5. Because of its special importance, the Sunday celebration gives way only to
solemnities or feasts of the Lord. The Sundays of the seasons of Advent, Lent, and Easter,
however, take precedence over all solemnities and feasts of the Lord. Solemnities occuring
on these Sundays are observed on the Saturdays preceding.
6. By its nature, Sunday excludes any other celebration's being permanently assigned
to that day, with these exceptions:
a. Sunday within the octave of Christmas is the feast of the Holy Family;
b. Sunday following 6 January is the feast of the Baptism of the Lord;
c. Sunday after Pentecost is the solemnity of the Holy Trinity;
d. the last Sunday in Ordinary Time is the solemnity of Christ the King.
7. In those places where the solemnities of Epiphany, Ascension, and Corpus Christi
are not observed as holydays of obligation, they are assigned to a Sunday, which is then
considered their proper day in calendar. Thus:
a. Epiphany, to the Sunday falling between 2 January and 8 January;
b. Ascension, to the Seventh Sunday of Easter;
c. the solemnity of Corpus Christi, to the Sunday after Trinity Sunday.

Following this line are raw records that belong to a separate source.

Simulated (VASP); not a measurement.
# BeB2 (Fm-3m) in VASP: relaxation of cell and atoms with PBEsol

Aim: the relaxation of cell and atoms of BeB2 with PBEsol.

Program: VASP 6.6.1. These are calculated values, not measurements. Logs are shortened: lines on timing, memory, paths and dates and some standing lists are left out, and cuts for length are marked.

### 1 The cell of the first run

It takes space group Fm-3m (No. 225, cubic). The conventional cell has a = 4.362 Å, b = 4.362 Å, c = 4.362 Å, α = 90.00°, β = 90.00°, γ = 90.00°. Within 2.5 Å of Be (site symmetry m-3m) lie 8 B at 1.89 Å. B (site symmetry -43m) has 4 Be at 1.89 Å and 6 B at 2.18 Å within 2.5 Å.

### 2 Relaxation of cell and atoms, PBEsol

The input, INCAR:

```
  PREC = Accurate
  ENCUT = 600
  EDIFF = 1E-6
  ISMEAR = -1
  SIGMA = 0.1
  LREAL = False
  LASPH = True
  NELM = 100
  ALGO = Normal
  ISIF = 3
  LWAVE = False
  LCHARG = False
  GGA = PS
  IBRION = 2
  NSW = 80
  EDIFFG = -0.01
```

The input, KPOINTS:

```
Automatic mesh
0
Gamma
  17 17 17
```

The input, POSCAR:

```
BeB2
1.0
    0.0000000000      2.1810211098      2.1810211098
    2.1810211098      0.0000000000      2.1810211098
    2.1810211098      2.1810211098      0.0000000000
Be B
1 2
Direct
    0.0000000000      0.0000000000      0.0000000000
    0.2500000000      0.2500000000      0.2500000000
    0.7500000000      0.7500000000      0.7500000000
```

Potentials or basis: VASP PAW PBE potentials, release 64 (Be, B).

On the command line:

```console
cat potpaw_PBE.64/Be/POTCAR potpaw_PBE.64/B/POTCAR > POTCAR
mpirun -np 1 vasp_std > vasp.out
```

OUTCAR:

III. Solemnities, Feasts, and Memorials
8. As it celebrates the mystery of Christ in yearly cycle, the Church also venerates
with a particular love Mary, the Mother of God, and sets before the devotion of the
faithful the memory of the martyrs and other saints. 
9. The saints of universal significance have celebrations obligatory throughout the entire
Church. Other saints either are listed in the General Calendar for optional celebration or
are left to the veneration of some particular Church, region, or religious family. 
10. According to their importance, celebrations are distinguished from each other and
named as follows: solemnities, feasts, memorials.
11. Solemnities are counted as the principal days in the calendar and their observance
begins with evening prayer I of the preceding day. Some also have their own vigil Mass
for use when Mass is celebrated in the evening of the preceding day.
The celebration of Easter and Christmas, the two greatest solemnities, continues for
eight days, with each octave governed by its own rules.
13. Feasts are celebrated within the limits of the natural day and accordingly do not
have evening prayer I. Exceptions are feasts of the Lord that fall on a Sunday in Ordinary
Time and in the Christmas season and that replace the Sunday office.
14. Memorials are either obligatory or optional. Their observance is integrated into the
celebration of the occurring weekday in accord with the norms set forth in the General
Instructions of the Roman Missal and the Liturgy of the Hours.
Obligatory memorials occurring on Lenten weekdays may only be celebrated as optional
Should more than one optional memorial fall on the same day, only one may be celebrated;
the others are omitted.
15. On Saturdays in Ordinary Time when there is no obligatory memorial, an optional
memorial of the Blessed Virgin Mary is allowed.
16. The days following Sundays are called weekdays. They are celebrated in different ways
according to the importance each one has.
a. Ash Wednesday and the days of Holy Week, from Monday to Thursday inclusive, have precedence
over all other celebrations.
b. The weekdays of Advent from 17 December to 24 December inclusive and all the weekdays
of Lent have precedence over obligatory memorials.
c. All other weekdays give way to solemnities and feasts and are combined with memorials.